The resulting shapefiles generated by ArcInfo were then imported into ECS for the conflation process.

CONFLATION DESCRIPTION

Base and Non-Base Coverages

ECS performs conflation on two coverages at a time. One coverage is identified to be more spatially accurate. This coverage is referred to as the base coverage. The geometry of the base coverage is anchored and is not modified during the conflation process. The other, less spatially accurate coverage is referred to as the non-base coverage. The non-base geometry is transformed via rubber-sheeting to match the base geometry during conflation. The DOT shapefile data was chosen to be the base coverage. Thus all features derived from the DOT geometry kept the same positional values. The geometry of conflated features derived from Tiger geometry were transformed to be consistent with the DOT geometry.

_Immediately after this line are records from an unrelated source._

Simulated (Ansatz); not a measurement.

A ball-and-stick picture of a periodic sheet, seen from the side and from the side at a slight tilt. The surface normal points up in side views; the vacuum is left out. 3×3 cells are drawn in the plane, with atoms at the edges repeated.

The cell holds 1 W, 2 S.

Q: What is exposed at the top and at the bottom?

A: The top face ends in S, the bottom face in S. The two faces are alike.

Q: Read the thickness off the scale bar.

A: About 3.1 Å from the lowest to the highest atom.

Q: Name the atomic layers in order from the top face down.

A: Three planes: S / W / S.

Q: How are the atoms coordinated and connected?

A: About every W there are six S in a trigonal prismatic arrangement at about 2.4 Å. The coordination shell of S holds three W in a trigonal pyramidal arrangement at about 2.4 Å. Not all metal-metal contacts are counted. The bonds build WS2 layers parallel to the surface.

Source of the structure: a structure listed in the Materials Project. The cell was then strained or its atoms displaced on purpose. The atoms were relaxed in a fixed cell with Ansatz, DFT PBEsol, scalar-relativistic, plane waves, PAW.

Figure 1 shows a subregion of the DOT base map in yellow and the Tiger non-base map in orange. The Tiger features are offset from the DOT features in different directions and by varying amounts throughout the road network.

Figure 1: Section of DOT and Tiger Road Coverages

The Conflation Process

The conflation process is carried out with ECS in three steps: node matching, line matching, and feature merging. Each of these steps is discussed in turn below.

Node matching is performed to create rubber-sheeting transformations and to match node features. Distance, topological and attribution measures are used for matching nodes.

In searching for candidate base and non-base node matches, ECS only considers node pairs within an operator-specified match distance. All base and non-base node pairs separated by more than this match distance are excluded as node match candidates.

Along with the distance between candidate matching nodes, the number and distribution of lines that meet at the node is an important measure of similarity. The ECS operator can specify the relative importance of this type of matching.

ECS can use a comparison of attribute values associated with line or node features as an additional node match measure. If arcs are present, the match is performed on attributes of the arcs incident at the nodes being compared. This match measure is effective at finding unique intersections of attributed arcs. For instance, it will match the intersection of Oak Street and Main Street between two road coverages. When appropriate attributes exist in the two maps, such as street names, this measure can clearly generate very high confidence node matches.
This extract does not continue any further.